Everyone in the Senate is getting along just fine — for now. Next year, however, the traditional civility will be tested with control of the chamber up for grabs.
Split-party Senate delegations, particularly those where the relationship between a state’s two Senators is testy to nominal at best, could face the added pressure of a heated 2012 election season as the Senator not on the ballot hits the campaign trail and works behind the scenes to defeat the one who is. This election-year dynamic is typical, but it could hold more significance in a chamber where Democrats’ four-seat majority is in jeopardy.
Interviews last week with a half-dozen Senators positioned to be on the attacking end confirmed that they intend to be active in supporting their party’s nominee against their state colleague. Members were hesitant to telegraph plans at this early stage of the cycle and said much depends on who wins their party’s nomination and the flow of the campaign as it unfolds. Still, none argued that Senate civility would preclude becoming involved where appropriate.
“I’ll support the nominee and I’ll do that actively,” Sen. Roy Blunt (R) said when asked what role he will play in trying to defeat fellow Missouri Sen. Claire McCaskill (D). “At the same time, I’m going to do my best to work with Sen. McCaskill on the things that we can agree on. My view is that 2011 is best spent finding the things we can agree on — and there will be a number of them — and 2012 being very straightforward about the things we don’t agree on. There will be a number of those things as well. We’ll have a good nominee. Missouri’s a competitive state, and I’ll be helping that nominee.”
Blunt and McCaskill have been players in Missouri politics for several years and were familiar with each other before Blunt landed in the Senate this year. Though not particularly close, the Senators described their relationship as cordial and professionally productive. McCaskill, who lost a 2004 gubernatorial bid to Blunt’s son, was not surprised to hear that her Senate colleague would be working against her in 2012.
“I don’t know how active Roy will be. I imagine in the election season I would expect to see him campaigning for a Republican nominee,” McCaskill said. “I think it would be naive of me to think that he wouldn’t be campaigning for the Republican nominee.”

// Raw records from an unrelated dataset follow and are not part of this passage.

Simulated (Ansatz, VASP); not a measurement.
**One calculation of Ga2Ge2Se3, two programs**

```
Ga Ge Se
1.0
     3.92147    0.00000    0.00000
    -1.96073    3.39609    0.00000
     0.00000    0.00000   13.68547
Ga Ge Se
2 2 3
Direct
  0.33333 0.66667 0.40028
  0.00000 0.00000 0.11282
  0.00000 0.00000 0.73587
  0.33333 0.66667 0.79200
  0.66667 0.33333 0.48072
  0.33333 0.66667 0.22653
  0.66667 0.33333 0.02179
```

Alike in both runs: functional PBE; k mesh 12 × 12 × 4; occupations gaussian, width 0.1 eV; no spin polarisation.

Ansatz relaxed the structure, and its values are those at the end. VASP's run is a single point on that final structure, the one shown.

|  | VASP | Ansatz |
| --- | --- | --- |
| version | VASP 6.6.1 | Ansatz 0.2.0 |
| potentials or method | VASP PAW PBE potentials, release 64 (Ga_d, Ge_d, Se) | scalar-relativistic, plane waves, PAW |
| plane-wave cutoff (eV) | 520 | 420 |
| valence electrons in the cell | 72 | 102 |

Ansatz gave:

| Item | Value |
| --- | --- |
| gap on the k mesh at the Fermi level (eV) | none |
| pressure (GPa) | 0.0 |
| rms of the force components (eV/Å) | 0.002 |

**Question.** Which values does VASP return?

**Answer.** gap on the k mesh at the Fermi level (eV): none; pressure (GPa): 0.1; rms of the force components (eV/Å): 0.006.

At least eight targeted Senate races feature Members in split-party delegations. Most in this group are Democrats, and most are running in either decidedly conservative states or swing states. But a few are Republicans, including Sen. Scott Brown (Mass.), who serves with Sen. John Kerry (D), and Sen. John Ensign, although the Nevadan is not assured of emerging from his state’s primary. He serves with Majority Leader Harry Reid (D).
Democrats expect Kerry to engage in the race against Brown and be helpful to the eventual Democratic nominee. But Massachusetts’ senior Senator declined to comment, saying he “can’t do any politics right now.”
Brown reacted similarly in discussing whether Kerry’s expected role in helping to defeat him would affect their interaction. “I’m so focused on 2011. John and I have a good relationship, and I’m trusting it will stay that way,” he said.
Reid and Ensign observe a nonaggression pact that prevents them from hurling negative rhetoric at each other in public. It does not prevent them from campaigning on behalf of each other’s opponents or participating in other political activities, such as fundraising and strategizing. It remains unclear whether Reid will be more active on behalf of the Democratic nominee in the event that Ensign is beaten in the GOP primary by Rep. Dean Heller, who is preparing to jump into the Senate race.
A Democratic Senate aide said Reid would continue to honor his pact with Ensign but would ensure that the Nevada Democratic Party “has the resources it needs to compete in all races.” The effective voter-turnout infrastructure that Reid assembled for his 2010 race is still in place and ready to be utilized for in 2012.
“He campaigned for Jack Carter in my last election; I campaigned for Sharron Angle,” Ensign said, explaining his nonaggression pact with Reid. “We just don’t say anything negative. Our agreement is just not to criticize each other.”
The Democrats potentially under fire from home-state Republican colleagues include Sen. Sherrod Brown, who represents Ohio with Sen. Rob Portman; Sen. Bob Casey, who serves Pennsylvania with Sen. Pat Toomey; Sen. Herb Kohl, who represents Wisconsin with Sen. Ron Johnson; Sen. Ben Nelson, who serves Nebraska with Sen. Mike Johanns; and Sen. Bill Nelson, who represents Florida with Sen. Marco Rubio.
Brown worked hard on behalf of Portman’s Democratic opponent in the 2010 campaign, and their relationship is still rocky. Portman confirmed in a brief interview that he would support Brown’s GOP opponent and hinted that his support could be extensive.
Rubio has a key fundraising role with the National Republican Senatorial Committee and is expected to raise money for the state party and campaign for Nelson’s opponent and the entire Florida GOP ticket in 2012, according to an aide to the Sunshine State freshman.
The Nebraska delegation could generate a particular amount of election-year friction. Johanns and Nelson, both former governors and not always on the friendliest of terms, are playing nice right now. Nelson said the two are cordial during the Nebraska Congressional delegation’s weekly Wednesday morning breakfast, and Johanns said their offices work together well despite numerous policy differences, including on the health care reform law that caused Nelson so much political damage with Cornhusker State voters.
But that could change in 2012. Johanns said he will support the Republican nominee, although he made it clear that he will “definitely not be involved in the [GOP] primary” and demurred when asked to speculate as to the extent of his involvement in the race. Nelson indicated he would be unhappy if Johanns were to be too aggressive and overt.
“I would hope it wouldn’t be contentious,” Nelson said. “I didn’t really participate in his election two years ago.”
A Washington, D.C., lobbyist with relationships on both sides of the aisle said the Nebraska race and others are likely to create a contentious political atmosphere in the Senate, as has increasingly been the case over the years. Particularly if control of the Senate hangs in the balance, leadership will put enormous pressure on Senators to aide challengers.
“Members are cautious,” this lobbyist said. “But if they smell blood in the water, forget it.”